After the World Cup there was a video going on around on facebook of a young soccer team. The players were all young children, less than 10 years old I’d guess. The coach has them all line up and then start dribbling a ball. After a few seconds he yells out, “Neymar!” And all the players immediately fall to the ground and grab either their knee or ankle and start crying.
They say, “Imitation is the sincerest form of flattery.”
It’s in our human nature for all of us, since we were very little. As little children we try to imitate our parents. Then of course the parents are mortified when a child begins imitating a particular bad habit, only to realize where said child learned that language or behavior. Outside of this Neymar joke, kids constantly try to imitate their favorite athletes, whether it’s a particular batting stance, or the latest dunk. As adults, in our workplaces we look up to certain leaders and try to imitate their practices. The list goes on and on.
Today St. Paul tells us in the second reading that we are to, “Imitate God.” What? How is that possible? How can you or I, limited as human beings, imitate God? We are sinners, we are broken, how can we possibly imitate God?
It starts right here. At this Altar. With the Eucharist, the, “living bread that came down from heaven.” The only way for us to become imitators of God is for us first to be transformed by God himself. Receiving this Bread of Life is meant to change us. It gives us the grace, the strength and courage we don’t have on our own, so that we might truly become capable of imitating God in every aspect of our life.

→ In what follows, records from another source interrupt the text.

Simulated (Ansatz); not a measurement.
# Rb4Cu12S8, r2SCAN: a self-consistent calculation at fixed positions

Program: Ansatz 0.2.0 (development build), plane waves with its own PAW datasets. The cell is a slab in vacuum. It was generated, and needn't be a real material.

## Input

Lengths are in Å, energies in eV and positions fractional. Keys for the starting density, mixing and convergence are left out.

But after we receive the Eucharist, how are we to go about imitating God? St. Paul tells us that first we must remove, “all bitterness, fury, anger, shouting, and reviling.” And that then it must be replaced with kindness, compassion, and forgiveness. He then goes even further by encouraging us to, “live in love, as Christ loved us and handed himself over for us, as a sacrificial offering to God.”
If we want to be imitators of God, then we are called to imitate his sacrificial love for us. In the Eucharist we receive his body, which he gave up for us on the Cross. Christ’s death on the Cross was the greatest act of sacrificial love ever. When it transforms us, then we become capable of imitating and living that same kind of sacrificial love.
This sacrificial love is not the love of good feelings. It’s not the love where you do something for someone else because it makes you feel good inside or later they will do something else for you. Rather, it is sacrificial because it is completely for the other, not concerned at all with oneself.
So in your homes, when you are tired, frustrated or annoyed, but your husband, wife, child, parent or sibling need your help, do it out of sacrificial love. Don’t make excuses, complain or expect anything in return. Love them by offering yourself in service to them. In that way you will be able to imitate God in your home.
Then when you leave your home and go out into your neighborhoods, places of work and schools, keep living that sacrificial love for others around you by helping those in need without counting the cost or worrying about what’s in it for me.
It’s easy to make excuses about why we aren’t good enough, we have our own problems, we are broken and limited too, why whatever little help we can offer won’t be enough etc. That’s why we receive the great gift of the Eucharist transform us into being capable of imitating God through sacrificial love.
Why should we even bother trying to be imitators of God?
The most direct answer is that St. Paul tells us to do so, but I know you’re probably wanting something more.
Beyond St. Paul’s command, we can return to our Gospel for more answers.
Firstly, we are called to imitate God in order for the salvation of our own souls. Christ tells us that we who believe, we who receive this living bread from heaven, we who imitate God, will have eternal life, will live forever.
Secondly, we imitate God in order to evangelize. To draw others to God. In the Gospel, the Jews couldn’t recognize Jesus as God. How many people in our community and society today fail to recognize God? It can be so difficult for any number of reasons. Our job is to be imitators of God through sacrificial love, so that others may come to know God too. When others see true, authentic acts of sacrificial love, it is attractive, it draws them into the mystery of God. This isn’t just my job as the priest. I can’t possibly be everywhere at once. This task of evangelization is on all of you to carry out, as imitators of God, in your homes, neighborhoods, the store, school and work.
We spend so much time imitating others. In sports, school, work, dance, play etc. Do we also spend time imitating God? It’s not easy, but God gives us the great gift of his very son to us in the Eucharist so that we might be made capable of imitating his same sacrificial love. By imitating God in this way we can enjoy eternal life, and hopefully, draw others to God as well.
Immaculate Conception Church
August 12, 2018 A.D. – 19th Sunday of Ordinary Time – Year B
*As always these homily texts are representative, as I deliver my homilies without text or notes, and naturally there are variations from Mass to Mass.